Bonds Flashcards
(124 cards)
What does a bond represent?
The issuer’s indebtedness.
What is the document that states the terms of a bond?
The bond’s indenture.
What is another name for the indenture?
Deed of trust.
What is the coupon rate?
The fixed annual interest rate for a bond.
What is the typical duration for long-term debt?
A minimum of five years, often 20-30 years.
What is traded in the money market?
Short-term loanable funds in the form of securities and loans.
What is the maturity date of money market instruments?
One year or less, usually less than six months.
How are money market instruments generally issued?
At a discount.
True or False: Money market instruments pay interest.
False.
What do buyers of money market instruments receive at maturity?
The principal amount.
Who are the primary purchasers of money market securities?
Institutions such as banks, insurance companies, and money market mutual funds.
What is the relationship between interest rates and the price of debt securities?
They fluctuate inversely.
What happens to interest payments when market prices fluctuate?
Interest payments stay the same.
What is the role of the indenture in bonds?
Describes the legal conditions of the bond.
What is the function of a paying agent?
To transmit payments of interest and principal to investors.
What does a quote of 100 for a bond represent?
Selling at 100% of its par value, or $1,000.
What is a trustee in the context of debt securities?
A financial institution that represents the investors.
What is the difference between secured and unsecured debt securities?
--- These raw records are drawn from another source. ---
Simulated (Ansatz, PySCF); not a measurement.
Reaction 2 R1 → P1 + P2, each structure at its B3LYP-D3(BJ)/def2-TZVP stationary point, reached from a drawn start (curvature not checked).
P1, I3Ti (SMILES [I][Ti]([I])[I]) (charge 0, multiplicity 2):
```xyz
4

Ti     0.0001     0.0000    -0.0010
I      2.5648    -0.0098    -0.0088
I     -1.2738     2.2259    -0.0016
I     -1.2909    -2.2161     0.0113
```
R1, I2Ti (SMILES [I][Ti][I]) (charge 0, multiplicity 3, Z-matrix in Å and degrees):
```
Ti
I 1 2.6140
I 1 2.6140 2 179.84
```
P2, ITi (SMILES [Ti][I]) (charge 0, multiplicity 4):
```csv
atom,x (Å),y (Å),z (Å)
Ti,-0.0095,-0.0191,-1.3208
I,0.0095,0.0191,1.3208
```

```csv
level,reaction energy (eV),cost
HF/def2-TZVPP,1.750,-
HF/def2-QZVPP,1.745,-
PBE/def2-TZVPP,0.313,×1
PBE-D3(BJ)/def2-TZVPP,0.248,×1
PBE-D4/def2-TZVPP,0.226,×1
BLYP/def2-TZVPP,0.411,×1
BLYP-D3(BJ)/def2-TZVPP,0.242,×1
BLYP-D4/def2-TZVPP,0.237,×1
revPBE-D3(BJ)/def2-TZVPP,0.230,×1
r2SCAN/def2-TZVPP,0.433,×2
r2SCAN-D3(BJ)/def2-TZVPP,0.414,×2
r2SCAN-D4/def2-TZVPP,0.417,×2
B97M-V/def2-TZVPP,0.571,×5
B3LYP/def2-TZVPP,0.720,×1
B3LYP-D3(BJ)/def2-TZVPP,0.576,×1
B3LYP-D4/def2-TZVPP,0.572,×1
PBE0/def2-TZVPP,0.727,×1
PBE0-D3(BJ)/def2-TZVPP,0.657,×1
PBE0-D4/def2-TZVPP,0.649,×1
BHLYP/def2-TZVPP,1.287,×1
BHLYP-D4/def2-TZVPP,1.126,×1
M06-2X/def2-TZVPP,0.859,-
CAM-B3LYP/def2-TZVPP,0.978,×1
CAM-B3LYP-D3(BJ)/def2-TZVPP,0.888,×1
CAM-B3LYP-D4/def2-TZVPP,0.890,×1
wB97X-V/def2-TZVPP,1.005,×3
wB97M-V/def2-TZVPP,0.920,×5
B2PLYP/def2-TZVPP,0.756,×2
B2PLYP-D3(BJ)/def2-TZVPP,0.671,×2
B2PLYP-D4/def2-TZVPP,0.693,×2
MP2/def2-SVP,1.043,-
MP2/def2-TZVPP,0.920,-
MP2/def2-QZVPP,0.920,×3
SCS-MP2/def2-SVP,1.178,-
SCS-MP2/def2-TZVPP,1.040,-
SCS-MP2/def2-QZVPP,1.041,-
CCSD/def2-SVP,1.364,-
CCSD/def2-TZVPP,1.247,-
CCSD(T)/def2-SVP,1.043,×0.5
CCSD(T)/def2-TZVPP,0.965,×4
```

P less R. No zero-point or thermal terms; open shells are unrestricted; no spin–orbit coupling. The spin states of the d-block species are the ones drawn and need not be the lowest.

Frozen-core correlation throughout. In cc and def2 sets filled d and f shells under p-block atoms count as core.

Secured has specific assets as collateral; unsecured does not.
What is a callable bond?
A bond that can be redeemed by the issuer before maturity.
What is call protection?
The number of years before the issuer may exercise the call provision.
Fill in the blank: The difference between the price paid for a money market instrument and the maturity value is considered _______.
interest.
True or False: Most bonds pay interest monthly.
False.
What is accrued interest?
Interest that has accumulated since the last payment date.
What happens when a bond is sold before the interest payment date?
The buyer pays the seller the amount of accrued interest.